Data Structures
Topics:
- Queues
- Stacks
- Doubly Linked Lists
- LRU Caches
- Binary Search Trees
- Tree Traversal
Stretch Goals:
- Generic Heaps
- AVL Trees
- Heaps
Tasks
- Day 1 In Class:
doubly_linked_list
- Day 1 Homework:
queue_and_stack
- Day 2 In Class: No Starter. Interview problems described below.
- Day 2 Homework:
lru_cache
- Day 3 In Class: No Starter. Research and planning exercise below.
- Day 3 Homework:
binary_search_tree
part 1 - Day 4 In Class: No Starter. White-boarding exercise below.
- Day 4 Homework:
binary_search_tree
part 2
NOTE: The quickest and easiest way to reliably import a file in Python is to just copy and paste the file you want to import into the same directory as the file that wants to import. This obviously isn't considered best practice, but it is the most reliable way to do it across all platforms. If the import isn't working, feel free to try this method.
Queues
- Should have the methods:
enqueue
,dequeue
, andlen
.enqueue
should add an item to the back of the queue.dequeue
should remove and return an item from the front of the queue.len
returns the number of items in the queue.
Doubly Linked Lists
- The
ListNode
class, which represents a single node in the doubly-linked list, has already been implemented for you. Inspect this code and try to understand what it is doing to the best of your ability. - The
DoublyLinkedList
class itself should have the methods:add_to_head
,add_to_tail
,remove_from_head
,remove_from_tail
,move_to_front
,move_to_end
,delete
, andget_max
.add_to_head
replaces the head of the list with a new value that is passed in.add_to_tail
replaces the tail of the list with a new value that is passed in.remove_from_head
removes the head node and returns the value stored in it.remove_from_tail
removes the tail node and returns the value stored in it.move_to_front
takes a reference to a node in the list and moves it to the front of the list, shifting all other list nodes down.move_to_end
takes a reference to a node in the list and moves it to the end of the list, shifting all other list nodes up.delete
takes a reference to a node in the list and removes it from the list. The deleted node'sprevious
andnext
pointers should point to each afterwards.get_max
returns the maximum value in the list.
- The
head
property is a reference to the first node and thetail
property is a reference to the last node.
Binary Search Trees
- Should have the methods
insert
,contains
,get_max
.insert
adds the input value to the binary search tree, adhering to the rules of the ordering of elements in a binary search tree.contains
searches the binary search tree for the input value, returning a boolean indicating whether the value exists in the tree or not.get_max
returns the maximum value in the binary search tree.for_each
performs a traversal of every node in the tree, executing the passed-in callback function on each tree node value. There is a myriad of ways to perform tree traversal; in this case any of them should work.
Heaps
- Should have the methods
insert
,delete
,get_max
,_bubble_up
, and_sift_down
.insert
adds the input value into the heap; this method should ensure that the inserted value is in the correct spot in the heapdelete
removes and returns the 'topmost' value from the heap; this method needs to ensure that the heap property is maintained after the topmost element has been removed.get_max
returns the maximum value in the heap in constant time.get_size
returns the number of elements stored in the heap._bubble_up
moves the element at the specified index "up" the heap by swapping it with its parent if the parent's value is less than the value at the specified index._sift_down
grabs the indices of this element's children and determines which child has a larger value. If the larger child's value is larger than the parent's value, the child element is swapped with the parent.
LRU Cache
An LRU (Least Recently Used) cache is an in-memory storage structure that adheres to the Least Recently Used caching strategy.

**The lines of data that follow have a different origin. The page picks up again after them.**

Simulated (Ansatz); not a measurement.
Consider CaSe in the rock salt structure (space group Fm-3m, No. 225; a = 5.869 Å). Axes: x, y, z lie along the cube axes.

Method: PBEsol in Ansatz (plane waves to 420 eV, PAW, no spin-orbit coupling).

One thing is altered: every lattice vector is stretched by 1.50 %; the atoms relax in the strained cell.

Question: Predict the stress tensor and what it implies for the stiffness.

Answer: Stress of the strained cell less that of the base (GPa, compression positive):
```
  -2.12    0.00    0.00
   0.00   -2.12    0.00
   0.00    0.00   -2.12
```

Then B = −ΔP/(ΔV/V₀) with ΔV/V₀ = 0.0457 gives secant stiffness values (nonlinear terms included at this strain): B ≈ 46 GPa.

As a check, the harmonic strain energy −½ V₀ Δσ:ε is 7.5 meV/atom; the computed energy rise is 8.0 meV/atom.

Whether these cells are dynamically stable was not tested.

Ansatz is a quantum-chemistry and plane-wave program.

In essence, you can think of an LRU cache as a data structure that keeps track of the order in which elements (which take the form of key-value pairs) it holds are added and updated. The cache also has a max number of entries it can hold. This is important because once the cache is holding the max number of entries, if a new entry is to be inserted, another pre-existing entry needs to be evicted from the cache. Because the cache is using a least-recently used strategy, the oldest entry (the one that was added/updated the longest time ago) is removed to make space for the new entry.
So what operations will we need on our cache? We'll certainly need some sort of set
operation to add key-value pairs to the cache. Newly-set pairs will get moved up the priority order such that every other pair in the cache is now one spot lower in the priority order that the cache maintains. The lowest-priority pair will get removed from the cache if the cache is already at its maximal capacity. Additionally, in the case that the key already exists in the cache, we simply want to overwrite the old value associated with the key with the newly-specified value.
We'll also need a get
operation that fetches a value given a key. When a key-value pair is fetched from the cache, we'll go through the same priority-increase dance that also happens when a new pair is added to the cache.
Note that the only way for entries to be removed from the cache is when one needs to be evicted to make room for a new one. Thus, there is no explicit remove
method.
Given the above spec, try to get a working implementation that passes the tests. What data structure(s) might be good candidates with which to build our cache on top of? Hint: Since our cache is going to be storing key-value pairs, we might want to use a structure that is adept at handling those.
Once you've gotten the tests passing, it's time to analyze the runtime complexity of your get
and set
operations. There's a way to get both operations down to sub-linear time. In fact, we can get them each down to constant time by picking the right data structures to use.
Here are you some things to think about with regards to optimizing your implementation: If you opted to use a dictionary to work with key-value pairs, we know that dictionaries give us constant access time, which is great. It's cheap and efficient to fetch pairs. A problem arises though from the fact that dictionaries don't have any way of remembering the order in which key-value pairs are added. But we definitely need something to remember the order in which pairs are added. Can you think of some ways to get around this constraint?
Stretch Goals
Generic Heaps
A max heap is pretty useful, but what's even more useful is to have our heap be generic such that the user can define their own priority function and pass it to the heap to use.
Augment your heap implementation so that it exhibits this behavior. If no comparator function is passed in to the heap constructor, it should default to being a max heap. Also change the name of the get_max
function to get_priority
.
You can test your implementation against the tests in test_generic_heap.py
. The test expects your augmented heap implementation lives in a file called generic_heap.py
. Feel free to change the import statement to work with your file structure or copy/paste your implementation into a file with the expected name.
AVL Tree
An AVL tree (Georgy Adelson-Velsky and Landis' tree, named after the inventors) is a self-balancing binary search tree. In an AVL tree, the heights of the two child subtrees of any node differ by at most one; if at any time they differ by more than one, rebalancing is done to restore this property.
We define balance factor for each node as :
balanceFactor = height(left subtree) - height(right subtree)
The balance factor of any node of an AVL tree is in the integer range [-1,+1]. If after any modification in the tree, the balance factor becomes less than −1 or greater than +1, the subtree rooted at this node is unbalanced, and a rotation is needed.
Implement an AVL Tree class that exhibits the aforementioned behavior. The tree's insert
method should perform the same logic as what was implemented for the binary search tree, with the caveat that upon inserting a new element into the tree, it will then check to see if the tree needs to be rebalanced.
How does the time complexity of the AVL Tree's insertion method differ from the binary search tree's?